College graduates in Beijing will leave campus roughly a month earlier than the usual time this summer due to the Olympics which is scheduled to start on Aug. 8 in the city.
Beijing municipal education authorities required all colleges located in Beijing to have their graduates leave campus at least one month earlier than they are usually asked to do.
Therefore, career service offices in local colleges sped up their paces in job counseling for would-be graduates. The majority of graduating students might find jobs before the end of April.
As usual, graduating students from prestigious schools are more competitive in the job market.
Qi Jinli, director of the career service office at Qinghua University, said 2,000 domestic and foreign employers provide more than 25,000 vacancies for the 3,800 graduating Qinghua students. Among those students, about 1,400 have found jobs. Qinghua is best-known for churning out high-quality engineers and technologists.

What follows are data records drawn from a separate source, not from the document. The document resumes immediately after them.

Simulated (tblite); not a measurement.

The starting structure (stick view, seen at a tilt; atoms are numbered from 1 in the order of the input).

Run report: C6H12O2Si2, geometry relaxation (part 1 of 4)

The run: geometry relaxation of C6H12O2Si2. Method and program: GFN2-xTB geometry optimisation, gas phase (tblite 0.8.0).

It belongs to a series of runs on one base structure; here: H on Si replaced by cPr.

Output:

Beijing is among the Chinese cities harboring most universities. Statistics from the Ministry of Education said the number of college students graduating in summer 2008 will reach a record high of 5.59 million, 640,000 more than that in 2007. Some of the graduating students will continue their academic pursuit in graduate schools, but the majority chunk of the college graduates will enter the job market.
The Ministry of Labor and Social Security said the urban unemployment rate in the past five years were lower than 4.3 percent. The government, however, sets the target of unemployment rate a little higher in 2008 to 4.5 percent.